When it snows at Lehigh, student life slows down in a way it usually doesn’t. The usual rush across campus fades as students pause to take in the quiet beauty of snow-covered walkways and buildings.
For a brief moment — as snow falls and weather alerts roll in — it almost feels like a classic snow day.
Then the email arrives: Classes will be held virtually.
Disappointment sets in as students open their laptops and log on from their bedrooms. Zoom classes are difficult to focus on, easy to tune out and rarely anyone’s preferred way to learn.
On paper, virtual classes make sense. Technology allows coursework to continue uninterrupted, even doing bad weather. But when every snow day turns into a regular workday, something meaningful is lost.
Snow days once offered a true break from routine. There were no early alarms, no screens and no expectations beyond staying warm and finding something enjoyable to do. Now, snow days mean rolling out of bed, opening Zoom and staring groggily into a camera while snow falls just outside the window.
Snow days aren’t just about missing class. They’re about shared downtime — rare moments when everyone is equally excused from being productive.
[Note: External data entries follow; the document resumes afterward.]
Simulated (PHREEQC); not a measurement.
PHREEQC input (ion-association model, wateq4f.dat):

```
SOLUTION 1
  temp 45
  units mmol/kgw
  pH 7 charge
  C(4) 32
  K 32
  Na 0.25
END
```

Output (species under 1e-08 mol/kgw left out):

That sense of community is harder to find when students are isolated behind individual screens. It’s impossible to spend time with friends while sitting on a Zoom call, and difficult to enjoy the snow while half-listening to a lecture. Virtual instruction may serve as a substitute when necessary, but it doesn’t replace the experience of a true day off simply because it snowed.
Ten years ago, virtual learning wasn’t an option. Snow days still existed. Campus functioned, learning continued, and life went on.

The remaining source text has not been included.